The Baram Dam is part of the Sarawak government’s plans to build up to 12 large dams, submerging a rainforest area of over 400km2 that is home to 20 indigenous groups.
Although Sarawak already has enough energy to meet its demand in the coming years, the government plans to provide cheap electricity to attract dirty, energy-intensive industrial investments. The plan is called SCORE and they aim to complete 6 of the dam projects by 2020 .
The proposed Baram Dam could displace up to 20,000 people from 26 villages; but communities are opposing the project, and have been manning two blockade sites for months now, one at the access road near Long Lama and one near the dam site.
They know what they are fighting against; three dams have already been built on indigenous lands in Sarawak and have had devastating effects on both communities and the environment. Also, the mounting costs of these dams will ultimately be borne by Malaysian tax payers, especially as the government removed energy subsidies after the 13th general election was over and there was no longer a need to sweet talk the electorate.
Those affected by dams in the various regions of Sarawak came together at the end of 2011 and founded the Save Sarawak Rivers Network (SAVE Rivers). That organization, as well as other groups, have been supporting the struggle for the rights of those affected and for the protection of the rainforests. In 2013 they have started occupying and blockading the roads to the dam site.
According to the mobilizers, social & Environmental Impact Assessments (SEIAs) are not being made public as per international dam building standards. Despite indigenous communities affected by the Baram dam requesting information to be made transparent, the Government and Sarawak Energy Berhad (SEB) have ignored them. There is currently no information publicly available as to what the intended Baram dam would look like.

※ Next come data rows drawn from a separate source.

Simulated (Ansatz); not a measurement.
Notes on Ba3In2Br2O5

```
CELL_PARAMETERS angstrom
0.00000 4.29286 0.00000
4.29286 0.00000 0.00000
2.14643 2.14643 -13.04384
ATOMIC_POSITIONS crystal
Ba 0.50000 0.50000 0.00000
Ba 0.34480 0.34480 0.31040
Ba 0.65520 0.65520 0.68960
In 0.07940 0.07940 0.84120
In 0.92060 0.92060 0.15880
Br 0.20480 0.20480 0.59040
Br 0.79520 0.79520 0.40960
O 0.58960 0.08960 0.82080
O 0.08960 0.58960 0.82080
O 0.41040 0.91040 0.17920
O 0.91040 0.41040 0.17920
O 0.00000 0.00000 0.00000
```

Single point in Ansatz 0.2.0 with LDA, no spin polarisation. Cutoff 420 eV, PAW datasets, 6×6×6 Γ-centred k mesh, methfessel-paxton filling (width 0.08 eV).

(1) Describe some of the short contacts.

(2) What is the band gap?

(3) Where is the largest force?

Companies linked to Chief Minister Taib Mahmud are the main beneficiaries of the cheap energy and contracts related to dam construction.
In September 2012, Sarawak's Save Rivers group lodged a complaint against the CEO of Sarawak Energy, Mr. Sjøtveit, with Malaysia'a Anti Corruption Commission MACC because Sarawak Energy had unduly favoured construction companies linked to the family of Chief Minister Taib Mahmud.
The campaign has already chalked up a number of successes. For example, In March 2012, the Rio Tinto mining group, announced it would scrap plans for a $2 billion aluminium smelter project in Sarawak because it "could not agree on the commercial power supply terms with Sarawak Energy".
In December 2012, Hydro Tasmania announced its withdrawal from Sarawak Energy's dam plans in the wake of an Australia tour by an indigenous delegation from Sarawak.
Despite the fact that work on the Baram Dam access roads began in 2013, the mobilizers say that effective resistance has already given its fruits, delaying work on the planned the Baram Dam.